The relentless acceleration is as mind-blowing as the epic exhaust note. Mercedes-Benz claims 0 to 62 mph in just 4.5 seconds. That’s 0.3-second inside the time BMW quotes for the new M3 and becomes all the more impressive when you realize you are hauling 3650 pounds. Top speed is nominally capped at 155 mph, however, customers who specify the C63’s optional performance package receive a remapped ECU that extends it to a rather more fitting 174 mph. “It’s geared to do more . . . much more,” says Moers, “but we’ve got to consider the stresses being placed on the tires.”

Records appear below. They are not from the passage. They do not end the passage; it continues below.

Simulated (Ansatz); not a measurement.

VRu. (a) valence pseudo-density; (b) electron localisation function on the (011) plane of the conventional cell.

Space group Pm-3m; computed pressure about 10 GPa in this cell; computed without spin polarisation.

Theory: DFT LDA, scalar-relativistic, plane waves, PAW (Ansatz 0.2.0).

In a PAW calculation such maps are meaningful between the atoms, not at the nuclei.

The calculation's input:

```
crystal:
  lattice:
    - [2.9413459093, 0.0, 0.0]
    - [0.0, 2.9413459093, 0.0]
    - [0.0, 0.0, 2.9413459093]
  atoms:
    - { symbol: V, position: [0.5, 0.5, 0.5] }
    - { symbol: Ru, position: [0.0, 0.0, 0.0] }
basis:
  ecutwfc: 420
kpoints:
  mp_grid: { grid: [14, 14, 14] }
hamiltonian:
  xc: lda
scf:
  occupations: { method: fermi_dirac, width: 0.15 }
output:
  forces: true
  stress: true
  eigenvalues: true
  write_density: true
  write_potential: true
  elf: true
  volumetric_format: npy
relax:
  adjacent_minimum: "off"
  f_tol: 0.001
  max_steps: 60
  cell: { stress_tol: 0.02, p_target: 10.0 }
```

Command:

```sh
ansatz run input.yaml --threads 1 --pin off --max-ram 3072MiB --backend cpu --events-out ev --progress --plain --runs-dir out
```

So it is no lightweight, but it has legs. Having seven gears to divvy up the power helps, of course. Even so, sixth and seventh are heavily overdriven to ensure fuel consumption remains semi-sane. On the early example we drove, however, the C63’s gearbox didn’t do the engine justice. Despite being reworked to provide a satisfying blip of the throttle on downshifts, it was slow to respond to upshift requests. AMG admits it needs work and says a fix is in the pipeline prior to North American sales early next year.
While its engine plays a major role in defining the new Mercedes, it is the determined and entertaining way its chassis deploys its substantial reserves that sets it apart from previous AMG models. It is responsive, communicative and adjustable on the limit—hardly how we’d describe its predecessor, whose bold engine dominated proceedings in such a way that it was to the detriment of the overall driving experience. Pushed hard, the C63 reveals a multifaceted purposefulness we can’t wait to measure against the new M3.
For all its inherent tautness, the ride is acceptable even on pockmarked pavement, with excellent rebound control helping to quell any nasty vertical movement. The front end is superbly damped, too, allowing the C63 to track faithfully without too much unsettling movement over bumps. Before long, you find yourself making big demands on the chassis, marveling at the directness and body control.
It takes a special road to extract its best—better, still, a track where the new AMG’s high limits can be explored in safety. With the new ESP system switched to Sport, oversteer can be dialed up at will. Barrel into a corner hard on the brakes, tap the shift paddle to engage a lower gear and . . . WHAM! A big application of throttle gets the rear swinging out wide. But rather than premature surrender to the commands of the electronics just as the real action commences (as in other AMG models), the C63 follows your instructions. It is terrifically adjustable, the slip angles controlled via the throttle. If all this is not enough, you can switch the ESP off completely, at which point it becomes an even more willing sideways companion.
We won’t see the C63 on these shores until next spring, and prices haven’t been set. We can’t emphasize enough just how much more invigorating AMG’s latest performance hero is to drive. It operates on a much higher level than its predecessor, in terms of performance and overall dynamic prowess. With the M3 waiting in the wings, the scene is now set for a battle royal.